So it worked for you, that bit of advice you picked up from the health visitor, teacher, friend or even off social network. But it doesn't mean you can start making other parents feel like they're failing because it doesn't work for them.
If you choose not to immunize your children that is your right, but don't tell other people that they're risking a life of disability with their child as you could be also & if your child contracts an illness they could have been immunized against, they and you could be responsible for making another child who is maybe too young for the next set of jabs very ill.
Ok that may be a bit extreme, you're untitled to your views and opinions but I'm fedup of seeing so many people quick to put others down then play the victim and claim they're being harassed by another blogger who disagrees with them.

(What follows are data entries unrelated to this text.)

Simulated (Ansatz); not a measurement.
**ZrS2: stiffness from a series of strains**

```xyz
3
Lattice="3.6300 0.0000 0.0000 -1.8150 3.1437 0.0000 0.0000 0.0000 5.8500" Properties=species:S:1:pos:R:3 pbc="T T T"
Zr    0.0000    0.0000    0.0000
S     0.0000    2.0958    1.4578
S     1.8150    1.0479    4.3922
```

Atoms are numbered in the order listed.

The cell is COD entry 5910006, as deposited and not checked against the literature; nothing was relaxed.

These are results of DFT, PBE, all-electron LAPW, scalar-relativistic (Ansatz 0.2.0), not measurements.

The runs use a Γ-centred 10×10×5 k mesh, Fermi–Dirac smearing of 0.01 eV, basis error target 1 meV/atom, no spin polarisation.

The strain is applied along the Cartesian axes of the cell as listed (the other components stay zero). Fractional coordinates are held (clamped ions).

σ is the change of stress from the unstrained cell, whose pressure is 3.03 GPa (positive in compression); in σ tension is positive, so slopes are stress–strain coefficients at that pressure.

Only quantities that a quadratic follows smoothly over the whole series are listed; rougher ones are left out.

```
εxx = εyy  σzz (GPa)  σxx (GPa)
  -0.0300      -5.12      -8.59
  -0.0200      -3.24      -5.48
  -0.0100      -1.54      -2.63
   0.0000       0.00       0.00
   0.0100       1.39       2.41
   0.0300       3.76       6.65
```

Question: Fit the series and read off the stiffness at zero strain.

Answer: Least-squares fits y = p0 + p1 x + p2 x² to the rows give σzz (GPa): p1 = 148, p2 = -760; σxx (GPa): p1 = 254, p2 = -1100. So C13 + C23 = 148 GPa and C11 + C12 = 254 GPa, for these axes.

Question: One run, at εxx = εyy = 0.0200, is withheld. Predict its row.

Don't try and make your battles, other people's. Use the proper channel if you as a family have been unfairly treated, talk about it, blog about it but stop trying to convince others that you are right, you may be, you may not be.
Bizarre as it may seem at the ripe old age of 44, I birthed 3 boys, all were induced, all were full term. I spent quite a few of those years as a single mum and purchased everything 2nd hand. Things were handed down and around with friends, kids were often swopped out with the neighbours kids for weekends camping, there were no gadgets, no sterilisers, no breast pumps and no labels.
When you give a process a label, one is being set up to fail. Baby Led Weening was doing the rounds on Mumsnet this week. As far as I can work out it involves sitting your child in a high chair, with the same foods as the rest of the family and letting them feed themselves. As one mumsnetter was informed 'she was insulting her child's intelligence by shoving a spoon in it's face'
I breast and bottle fed all 3 to different ages, I mashed up their food (I didn't own a liquidiser) and spoon fed them, I let them eat and explore their own foods.
I didn't have pram envy, or designer nursery's, I didn't have bank loans and credit cards to pay for all the stuff I didn't need. I was proud to announce I'd picked up something for almost free and the competition at nursery and later in the school play ground was all about who knew who and what they were passing down this week.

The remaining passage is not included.